Saturday, 30 June 2012

How To Avoid Investing Too Conservatively

By Tim Parker


If you don't do anything, you can't lose money. That might be true with slot machines, horse racing and the lottery, but it's not true with investing. Skilled investors know that the price of doing nothing or not enough can result in losses; not the lost value of stocks or mutual funds, but other losses not plainly visible to the eye of a new investor. Here's what you need to know about how these losses can affect you.

Beware of Inflation

If you have a few decades behind you, you probably remember the days of being a kid, where you could hop on your bike with a quarter, take it to a local store and buy a piece of candy. As you got older, you remember buying gasoline for less than a dollar per gallon.
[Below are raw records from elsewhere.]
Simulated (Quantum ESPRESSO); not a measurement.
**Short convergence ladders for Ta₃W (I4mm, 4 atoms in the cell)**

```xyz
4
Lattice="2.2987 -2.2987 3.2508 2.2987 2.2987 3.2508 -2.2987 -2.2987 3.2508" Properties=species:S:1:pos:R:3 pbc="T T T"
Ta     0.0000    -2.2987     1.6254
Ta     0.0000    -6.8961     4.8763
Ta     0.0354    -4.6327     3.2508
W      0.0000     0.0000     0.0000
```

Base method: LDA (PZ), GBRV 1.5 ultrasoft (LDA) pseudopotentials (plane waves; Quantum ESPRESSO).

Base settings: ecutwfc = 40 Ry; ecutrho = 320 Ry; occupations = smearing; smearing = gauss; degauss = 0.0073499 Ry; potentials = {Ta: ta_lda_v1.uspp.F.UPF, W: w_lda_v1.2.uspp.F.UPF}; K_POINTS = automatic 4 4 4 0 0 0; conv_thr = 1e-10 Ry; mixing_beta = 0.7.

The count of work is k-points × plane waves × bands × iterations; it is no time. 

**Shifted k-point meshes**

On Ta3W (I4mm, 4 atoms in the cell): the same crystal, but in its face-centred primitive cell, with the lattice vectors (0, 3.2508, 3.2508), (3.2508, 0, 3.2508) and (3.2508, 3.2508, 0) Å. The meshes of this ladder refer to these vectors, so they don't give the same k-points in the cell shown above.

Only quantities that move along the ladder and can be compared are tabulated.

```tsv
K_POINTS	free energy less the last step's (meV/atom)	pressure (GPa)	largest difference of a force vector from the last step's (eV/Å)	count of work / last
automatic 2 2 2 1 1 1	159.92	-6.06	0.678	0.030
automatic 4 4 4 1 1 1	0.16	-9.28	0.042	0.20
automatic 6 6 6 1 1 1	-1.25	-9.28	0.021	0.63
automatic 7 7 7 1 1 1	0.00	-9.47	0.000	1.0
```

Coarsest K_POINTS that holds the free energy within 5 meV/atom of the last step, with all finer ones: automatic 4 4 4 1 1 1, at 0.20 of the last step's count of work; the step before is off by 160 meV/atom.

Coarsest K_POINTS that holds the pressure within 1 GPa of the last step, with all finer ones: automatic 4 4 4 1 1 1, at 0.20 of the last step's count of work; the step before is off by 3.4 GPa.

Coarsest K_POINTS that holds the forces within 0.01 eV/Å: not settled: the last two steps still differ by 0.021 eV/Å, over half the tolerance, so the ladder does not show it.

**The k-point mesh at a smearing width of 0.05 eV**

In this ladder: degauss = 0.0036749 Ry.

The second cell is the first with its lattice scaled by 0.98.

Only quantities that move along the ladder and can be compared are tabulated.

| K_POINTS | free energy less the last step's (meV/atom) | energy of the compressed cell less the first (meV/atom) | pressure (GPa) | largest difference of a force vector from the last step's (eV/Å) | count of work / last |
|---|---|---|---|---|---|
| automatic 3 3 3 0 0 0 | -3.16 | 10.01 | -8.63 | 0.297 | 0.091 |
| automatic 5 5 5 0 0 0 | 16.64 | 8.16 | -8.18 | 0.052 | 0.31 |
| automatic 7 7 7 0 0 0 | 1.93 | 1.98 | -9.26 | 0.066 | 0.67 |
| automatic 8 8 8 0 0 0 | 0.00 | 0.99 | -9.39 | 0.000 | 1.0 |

Your money had more buying power back in those days, but today a quarter has to be combined with other quarters to have much buying power and a gallon of gas is close to $4. For an investor, inflation is fundamentally important; just as inflation has contributed to changes in the price of gas over the years, it can have a surprising affect on your investments, if you're not prepared for it.

Don't Hold Cash

Holding onto cash for long periods of time, waiting for the market to bottom, reduces the value of your money. You might be able to earn 1% from a savings account right now but if the current rate of inflation is 2.3%, inflation is causing an annual loss of 1.3%.

Holding cash for short periods of time is a wise investment choice, but over the long term you're silently losing purchasing power, and purchasing power is the only reason we hold currency. How do you combat inflation? Put that money to work but only in investments that earn a rate of return higher than the rate of inflation.